Generating the video sitemap takes much more time and storage space.

Google can just as easily parse the video metadata out from the page using the metadata from the player's iframe, or using metadata on the containing page in RDFa, Facebook Share, or schema.org format.

So for large amounts of videos, it seems preferable to only generate a web sitemap and trust the search engines to correctly parse the metadata to be included in video search.

Storage

The sitemap files currently are generated into and stored inside api/current/public/system. This public/system directory stays constant throughout API server updates, so the sitemap files don't need to be regenerated all the time.

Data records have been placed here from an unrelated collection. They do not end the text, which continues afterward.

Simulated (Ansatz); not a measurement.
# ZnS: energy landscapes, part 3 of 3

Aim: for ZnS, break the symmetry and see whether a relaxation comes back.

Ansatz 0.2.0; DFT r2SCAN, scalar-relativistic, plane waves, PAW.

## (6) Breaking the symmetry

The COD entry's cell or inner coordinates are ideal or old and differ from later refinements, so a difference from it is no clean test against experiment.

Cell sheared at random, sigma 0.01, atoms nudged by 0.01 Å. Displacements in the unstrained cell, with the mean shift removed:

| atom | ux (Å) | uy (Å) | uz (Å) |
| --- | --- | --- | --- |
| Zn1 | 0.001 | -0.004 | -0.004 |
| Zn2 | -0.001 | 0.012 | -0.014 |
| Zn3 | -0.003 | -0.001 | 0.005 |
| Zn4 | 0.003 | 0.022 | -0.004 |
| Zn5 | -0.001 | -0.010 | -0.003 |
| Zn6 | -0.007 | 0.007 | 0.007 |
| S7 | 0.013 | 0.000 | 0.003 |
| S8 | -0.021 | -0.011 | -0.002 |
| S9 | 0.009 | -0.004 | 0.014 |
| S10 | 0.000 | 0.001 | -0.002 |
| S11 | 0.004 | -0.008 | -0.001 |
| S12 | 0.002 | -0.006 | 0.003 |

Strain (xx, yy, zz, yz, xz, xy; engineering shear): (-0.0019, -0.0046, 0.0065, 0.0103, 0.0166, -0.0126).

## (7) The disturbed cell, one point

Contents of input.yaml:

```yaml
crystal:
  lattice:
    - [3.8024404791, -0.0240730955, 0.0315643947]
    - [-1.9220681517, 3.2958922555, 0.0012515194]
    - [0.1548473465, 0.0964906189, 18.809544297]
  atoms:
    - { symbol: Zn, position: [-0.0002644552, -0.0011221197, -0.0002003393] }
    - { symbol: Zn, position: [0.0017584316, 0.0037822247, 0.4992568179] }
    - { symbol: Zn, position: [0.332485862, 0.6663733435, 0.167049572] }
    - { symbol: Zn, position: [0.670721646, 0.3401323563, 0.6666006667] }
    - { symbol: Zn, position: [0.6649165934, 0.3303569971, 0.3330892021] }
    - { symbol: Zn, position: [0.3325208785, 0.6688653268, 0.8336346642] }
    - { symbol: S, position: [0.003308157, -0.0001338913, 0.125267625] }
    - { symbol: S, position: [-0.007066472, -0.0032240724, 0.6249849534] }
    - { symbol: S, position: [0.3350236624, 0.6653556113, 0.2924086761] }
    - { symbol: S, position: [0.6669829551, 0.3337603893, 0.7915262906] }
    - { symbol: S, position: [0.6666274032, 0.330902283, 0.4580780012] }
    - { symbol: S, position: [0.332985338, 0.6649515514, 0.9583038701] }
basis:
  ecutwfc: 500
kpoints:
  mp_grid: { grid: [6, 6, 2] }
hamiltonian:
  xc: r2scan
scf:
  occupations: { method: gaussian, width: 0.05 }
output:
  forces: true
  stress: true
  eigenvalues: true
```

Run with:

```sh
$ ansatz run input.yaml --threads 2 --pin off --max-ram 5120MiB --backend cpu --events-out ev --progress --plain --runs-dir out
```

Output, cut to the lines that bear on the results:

For a since of storage requirments -- 18.5 million URLs currently take roughly 560 MB of storage for the sitemap files.

Runtime

An example runtime for generating web-only (no video) sitemaps is:

Sitemap stats: 18,483,514 links / 370 sitemaps / 400m42s

Future Improvements

One could make incremental sitemap additions much faster by storing the mongodb id of the last video processed in a file. The sitemap generation code could be altered to read in this id and only add new videos to the existing sitemap.

C APIs

Overview

The C APIs provide a more efficient way of querying the Shelby database for substantial amounts of data, processing that data, and returning it as a JSON data structure to the calling code.

Rails, accessing mongodb through mongomapper, must convert the mongodb bson data into a Ruby (Rails) data structure. Eventually this goes through other manipulations to convert the Ruby data structure back into JSON for output.

The C API code avoids one translation of the data by keeping the mongodb data in its native bson format. It also is more efficient at doing the JSON conversion, yielding overall much improved performance over Rails APIs performing the same tasks.

C Code

The C code itself is stored in the badly named cpp directory (it was named when there was still C++ code in the mix as well).

Source code is in cpp/source or cpp/lib. Sconstruct and the site_scons directory contain the scons code for building. scons is what the cool kids use nowadays -- only old school folks use make.

Preparation

Two of the libraries used by the C APIs (mongo-c-driver and yajl) are actually git submodules. To initialize and update the git submodules, one must do the following:

  • Run git submodule init from the top level of shelby_gt
  • Run git submodule update from the top level of shelby_gt

These commands must complete successfully to guarantee functionality. If you see any errors during this process, you must debug and resolve them.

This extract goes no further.